According to various opinions and experts, startups fail mostly due to five reasons:
  1. Founder/management problems
  2. Ignoring/forgetting target customers/clients before building the product/service
  3. Running out of capital before gaining traction
  4. Market-product problems (lack of compelling value proposition to engage customers; wrong timing)
  5. Business model failures (optimism about acquiring and retaining customers)
Points 4 and 5 are usually a result of failing to engage potential customers/clients/market.
Point 3 is caused by not generating enough revenues, which means either erroneous forecasting or failing to acquire enough customers/clients or unexpected market reaction, all of which are tantamount to failing to get enough customers/clients to stay afloat or break-even.
Point 2 is about either not doing market research or getting a wrong feedback/signals from the target market/audience.
And in certain cases, point 1 ends up causing a problem for the brand (creating brand loyalty and awareness) and thus damages it.

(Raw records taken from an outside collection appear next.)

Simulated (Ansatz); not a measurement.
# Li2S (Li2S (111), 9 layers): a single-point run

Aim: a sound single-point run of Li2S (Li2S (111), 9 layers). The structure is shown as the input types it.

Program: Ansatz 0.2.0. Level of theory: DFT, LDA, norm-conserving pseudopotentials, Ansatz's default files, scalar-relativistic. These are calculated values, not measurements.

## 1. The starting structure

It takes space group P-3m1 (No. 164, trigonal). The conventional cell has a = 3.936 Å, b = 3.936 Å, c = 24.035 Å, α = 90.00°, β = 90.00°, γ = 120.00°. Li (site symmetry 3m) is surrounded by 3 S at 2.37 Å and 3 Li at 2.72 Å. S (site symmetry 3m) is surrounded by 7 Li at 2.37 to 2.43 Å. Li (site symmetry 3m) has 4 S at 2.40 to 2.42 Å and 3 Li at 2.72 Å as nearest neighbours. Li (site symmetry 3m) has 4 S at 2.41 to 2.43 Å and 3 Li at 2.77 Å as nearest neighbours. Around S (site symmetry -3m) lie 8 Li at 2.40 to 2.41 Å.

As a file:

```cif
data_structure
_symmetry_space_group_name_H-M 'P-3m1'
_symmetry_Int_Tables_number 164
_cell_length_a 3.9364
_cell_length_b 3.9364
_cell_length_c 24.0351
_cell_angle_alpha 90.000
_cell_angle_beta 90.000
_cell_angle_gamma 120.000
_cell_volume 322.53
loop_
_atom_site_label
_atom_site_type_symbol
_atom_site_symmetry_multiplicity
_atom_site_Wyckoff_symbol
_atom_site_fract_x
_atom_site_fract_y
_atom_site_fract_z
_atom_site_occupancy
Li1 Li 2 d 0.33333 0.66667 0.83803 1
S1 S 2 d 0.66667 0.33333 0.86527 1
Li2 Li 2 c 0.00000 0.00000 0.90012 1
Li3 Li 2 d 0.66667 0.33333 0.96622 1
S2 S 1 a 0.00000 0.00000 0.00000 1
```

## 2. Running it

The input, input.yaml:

The two pillars that will make or break a startup

A brief look at most of the points above shows that customer acquisition/ engagement/retention and brand loyalty/image/reputation are the two key pillars, which make or break a startup, especially at its early stage of development.
These two pillars, customer and brand, are also at the heart of why gamification is considered as an essential methodology for many big and small companies which look at ways of reviving/launching/increasing their customer and brand pillars.
According to one M2 Research, nearly half (47%) of client implementations focus on user engagement, while 22% revolve around brand loyalty and 15% are focused on brand awareness. Therefore, gamification seems to be especially effective in three business areas: customer engagement, brand loyalty and brand awareness.
Another M2 study points that consumer-driven gamification commanded more than 90% market-share in 2011. Vendors claim that gamification can lead to a 100% to 150% pickup in engagement metrics including unique views, page views, community activities, and time on site. A recent Saatchi and Saatchi study claimed 58% of respondents think it is important – i.e. they will engage with the brand – for brands to be playful and fun.

What does successful engagement mean?

Previously, Forrester defined successful engagement as degrees of the four I’s: involvement, interaction, intimacy and influence. Gamification utilizes these strategies to enhance communication and action, and in turn, create more compelling and memorable experiences for customers.
“Industry research shows that 27 million web sites launched in December 2011; that’s 383 million more sites than there were in 2010,” according to another report. “Clearly the audience size is growing, so competition for consumer eyeballs is becoming more intense. Gamification can help retailers differentiate their message, engage more users and provide more compelling experiences.”
To conclude, gamification, intuitively speaking, has always been a one approach that startups could have relied on in order to maximize their chance of not only surviving but also thriving. And since few years ago, there are an increasing number of gamification tools and methodologies being made available on the Internet, which can and must be adapted by startups if they want to stand a chance of launching and existing in the increasingly overcrowded Internet world!